These long nights of food and drink are a staple of this venture, and one my extended family is delighted to inhabit. Moreover, for an American, Europe in 2023 is straight-up cheap. We repeatedly marvel at the cost it takes to feed a large group, all in a transparent price structure free from any pressure to tip. Somewhere in here there is a longer discourse on the relative merits of the high-stakes, higher-growth American economy versus its European counterparts, which are noticeably more sclerotic but nonetheless pay servers living wages and give people the leisure to enjoy nights like this. For a tourist drifting through, though, it’s not hard to eat up this lifestyle.

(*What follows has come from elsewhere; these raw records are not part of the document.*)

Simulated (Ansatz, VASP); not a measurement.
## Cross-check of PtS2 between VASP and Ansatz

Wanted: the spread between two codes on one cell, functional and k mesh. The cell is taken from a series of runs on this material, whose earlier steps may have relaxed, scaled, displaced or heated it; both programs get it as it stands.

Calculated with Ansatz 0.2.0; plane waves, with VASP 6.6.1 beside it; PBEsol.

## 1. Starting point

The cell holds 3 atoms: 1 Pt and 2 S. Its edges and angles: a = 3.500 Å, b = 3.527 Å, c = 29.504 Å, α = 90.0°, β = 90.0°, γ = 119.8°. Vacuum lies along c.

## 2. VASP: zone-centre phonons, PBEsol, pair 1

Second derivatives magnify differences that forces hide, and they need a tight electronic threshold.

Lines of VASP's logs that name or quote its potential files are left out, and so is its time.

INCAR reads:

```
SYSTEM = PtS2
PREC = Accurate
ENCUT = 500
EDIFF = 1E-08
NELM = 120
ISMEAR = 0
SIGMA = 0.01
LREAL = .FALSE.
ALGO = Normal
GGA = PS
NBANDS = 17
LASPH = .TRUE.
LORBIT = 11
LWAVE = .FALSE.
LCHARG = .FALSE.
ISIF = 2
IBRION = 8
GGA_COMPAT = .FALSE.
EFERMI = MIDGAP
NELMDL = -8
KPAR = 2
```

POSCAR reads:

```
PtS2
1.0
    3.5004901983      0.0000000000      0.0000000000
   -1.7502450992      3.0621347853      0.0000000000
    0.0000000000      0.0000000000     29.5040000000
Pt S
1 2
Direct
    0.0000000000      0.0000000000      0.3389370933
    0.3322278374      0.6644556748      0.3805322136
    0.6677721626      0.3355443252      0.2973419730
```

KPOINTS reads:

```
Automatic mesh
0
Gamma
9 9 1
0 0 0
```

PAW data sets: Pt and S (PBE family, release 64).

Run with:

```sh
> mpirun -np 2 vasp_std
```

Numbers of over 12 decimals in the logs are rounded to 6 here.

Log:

When I pull open the curtains on my sixth day in Europe, it’s clear I’m in a different land. The ship has nudged directly into the harbor of Messina, the city baked in a brown-gold tinge that blurs both its historic monuments and its newer apartment blocks. Messina clearly lacks Venetian wealth or even Ravenna’s calm, stately history. It does, however, command the strait between Calabria and Sicily, the only stop on this cruise where one can stroll two blocks off the boat and be in the middle of the city instead of some large working port. It is a gateway city, both to the Italian mainland across the whirlpool-filled strait and down the Sicilian coast.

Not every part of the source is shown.